Conversation
Following several discussions internal to the Tendermint engineering team, I am posting an RFC discussing the high-level details of the Tendermint team owning and operating a long-lived testnet in order to build experience running Tendermint, and to demonstrate that Tendermint is stable under production workloads. The outcome of this RFC will be a new track of work to begin building and maintaining a testnet associated with the main branch of tendermint. See the "Testnet MVP" section specifically for some of the first milestones. Note, I added the RFC where it would live once #9115 is merged to restore the RFC layout from the v0.36.x branch. docs/rfc/README.md will need to be updated to include this RFC once #9115 is merged. This RFC is related to #9078.
thanethomson
left a comment
There was a problem hiding this comment.
Sounds like a great idea to me. What're the next steps from here?
We should probably establish when the best time would be to get the MVP up and running. Is this something that'd add value during our Q3 work?
| but rather to demonstrate that Tendermint blockchains as a whole can be stable | ||
| under a production load. | ||
| Of course we will inject faults periodically, but the intent is to observe and prove that | ||
| the testnet is resilient to those faults. |
There was a problem hiding this comment.
From this I derive that we can inject malicious/faulty behavior, but this behavior should not in principle halt or produce irrecoverable errors in the chain?
There was a problem hiding this comment.
I've thought about this for a few minutes and I'm not sure how to add it to the document.
If you knew that running a particular command did something strange on a 3-node testnet, and you were curious what effect it had on a 100-node testnet: I think it would be okay to run that against the main testnet, even with an uncertain risk that it would halt the testnet.
But if you were certain that you could halt the main testnet with a single command, then I would recommend that you would not run it -- unless perhaps you were going to confirm that the next software update was capable of recovering from said halt.
This is a kind of fuzzy area that I think is fine to omit from the document for now.
williambanfield
left a comment
There was a problem hiding this comment.
Thanks for putting this together! All comments I've made are as points of discussion, but I'm very happy with where the doc is so far.
| We may eventually discover that there is good reason to run more than one testnet for a branch, | ||
| perhaps due to a significant configuration variation. | ||
|
|
||
| ### Testnet lifecycle |
There was a problem hiding this comment.
Is the notion that the testnet will run continuously, with each deploy simply re-installing the tendermint code? Or would the goal be to create a fresh Tendermint instance - new DBs, new configs, etc - on every deploy?

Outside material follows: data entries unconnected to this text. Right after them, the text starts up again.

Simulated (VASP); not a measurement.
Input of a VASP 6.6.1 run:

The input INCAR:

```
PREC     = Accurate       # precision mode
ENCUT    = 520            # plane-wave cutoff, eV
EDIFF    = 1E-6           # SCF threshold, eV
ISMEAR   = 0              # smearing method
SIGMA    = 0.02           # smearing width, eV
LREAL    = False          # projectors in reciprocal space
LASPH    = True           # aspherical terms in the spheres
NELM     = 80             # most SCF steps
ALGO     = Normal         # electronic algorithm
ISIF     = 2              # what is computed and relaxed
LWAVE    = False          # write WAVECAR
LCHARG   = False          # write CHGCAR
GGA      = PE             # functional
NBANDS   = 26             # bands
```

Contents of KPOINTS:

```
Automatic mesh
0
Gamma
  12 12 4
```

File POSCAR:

If we keep the testnet running continuously, that will somewhat force us to ensure that intermediate versions of unreleased software are compatible with each other. I think that that burden may be a bit higher than we'd like to bear but I'm open to being convinced otherwise.
There was a problem hiding this comment.
I clarified in f6d33c4 that the testnet is intended to be run continuously, but engineers should be very empowered to destroy and recreate the testnet if they think handling an unreleased breaking change is not worth the time.
IMO, if it's a couple-line commit to make an internally breaking change forwards-compatible, and it's five minutes to write that code, I would hope the engineer would take that approach. If it would take at least an hour to write code to handle an unreleased breaking change, I would have no issue with the decision to wipe out the old testnet and recreate it.
| - The testnet self-updates following a new commit pushed to Tendermint's `main` branch on GitHub | ||
| (there are some omitted steps here, such as CI building appropriate binaries and | ||
| somehow notifying the testnet that a new build is available) | ||
| - The testnet runs the Tendermint KV store for MVP |
There was a problem hiding this comment.
KV store seems a-ok to me!
| a restart for a new binary | ||
| - The testnet operators are notified if any node stops updating blocks, | ||
| and by extension if a chain halt occurs | ||
| - The testnet has a minimum of 1 full node and 3 validators |
There was a problem hiding this comment.
I like how small it is to start. Get our feet wet while we build the muscle.
| - The testnet is running directly on VMs or compute instances; | ||
| while Kubernetes or other orchestration frameworks may offer many significant advantages, | ||
| the Tendermint engineers should not be required to learn those tools in order to | ||
| perform basic debugging |
There was a problem hiding this comment.
I would contend that using kube, in general, should be a non-goal of any such project. Our users almost exclusively do not use it from what I've observed. They run the binary on VMs and we should attempt to mimic what they do as much as possible.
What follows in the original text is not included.